The U. S. Court of Appeals for the Federal Circuit reversed the Trademark Trial and Appeal Board’s
(the Board) decision, holding that a Cuban cigar manufacturer’s
standing to pursue cancellation of two federal registrations was not
barred in light of a prior decision of the U.S. Court of Appeals for the
Second Circuit, which held that the Cuban Assets Control Regulations
(CACR) precluded the Cuban company from owning the marks at
issue. Empresa Cubana Del Tabaco (d/b/a Cubatabaco) v. General Cigar
Co., Inc., Case No. 13-1465 (Fed. Cir., June 4, 2014) (Rader, J.).
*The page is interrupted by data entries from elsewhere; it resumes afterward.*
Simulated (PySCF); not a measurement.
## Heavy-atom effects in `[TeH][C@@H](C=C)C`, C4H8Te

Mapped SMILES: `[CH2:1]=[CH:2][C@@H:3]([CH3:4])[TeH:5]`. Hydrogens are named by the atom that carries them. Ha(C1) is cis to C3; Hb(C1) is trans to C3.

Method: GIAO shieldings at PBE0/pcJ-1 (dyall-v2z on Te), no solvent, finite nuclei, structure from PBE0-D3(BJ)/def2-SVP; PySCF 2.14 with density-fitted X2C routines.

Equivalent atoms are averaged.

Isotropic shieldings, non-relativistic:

The plaintiff, Cubatabaco, is a Cuban entity that owns the COHIBA
mark in Cuba for use in connection with cigars. The defendant, General
Cigar, owns two trademark registrations for the mark COHIBA for use in
connection with cigars.
In 1997, Cubatabaco filed an application to register the COHIBA mark
in the United States for cigars and related goods, based on its
registration of the same mark in Cuba. Cubatabaco relied on Section
44(e) of the Lanham Act, which allows a foreign applicant to rely on a
foreign registration to register the same mark in the United States if
the applicant has a bona fide intent to use the mark in commerce. The
U.S. Patent and Trademark Office (PTO) rejected Cubatabaco’s trademark
application based on General Cigar’s registrations, so Cubatabaco filed a
petition to cancel General Cigar’s trademark registrations for COHIBA.
Under the CACR, a Cuban entity is prohibited from a wide range of
transactions in the United States. However, the CACR contains certain
exceptions for Cuban entities to engage in certain otherwise prohibited
transactions pursuant to a general or a specific license. Cubatabaco
obtained a special license and sued General Cigar over its use of the
COHIBA mark.
The district court cancelled the two trademark registrations owned by
General Cigar but the 2d Circuit reversed the decision, stating that
the court could not grant Cubatabaco injunctive relief because that
remedy would entail a prohibited transfer of property under the CACR,
since Cubatabaco would acquire ownership of the mark.
When the PTO cancellation proceeding resumed, the Board held that
Cubatabaco lacked standing to challenge the trademark registrations of
the same mark because Cubatabaco was deemed to have no property interest
in the mark. Cubatabaco appealed.
On appeal, the Federal Circuit found that neither the 2d Circuit
decision nor the CACR prohibits Cubatabaco from registering the mark.
The Court also held that CACR authorizes Cubatabaco to seek cancellation
of registrations that block its application: “Because the USPTO
refused Cubatabaco’s registration based on likelihood of confusion with
General Cigar’s Registrations, Cubatabaco has a real interest in
cancelling the Registrations and a reasonable belief that the
Registrations blocking its application are causing it damage. Cubatabaco
therefore has a cause of action under the Lanham Act to seek
cancellation of the Registrations.”
Finally, the Federal Circuit found that neither issue preclusion nor
claim preclusion barred any of the grounds on which Cubatabaco sought
cancellation. Claim preclusion did not apply because the 2d Circuit did
not render a final judgment on the merits of the cancellation claims.
Issue preclusion did not apply because of various reasons depending on
the specific grounds, e.g., the 2d Circuit did not address a particular
ground or determination of the issue was not necessary to the judgment.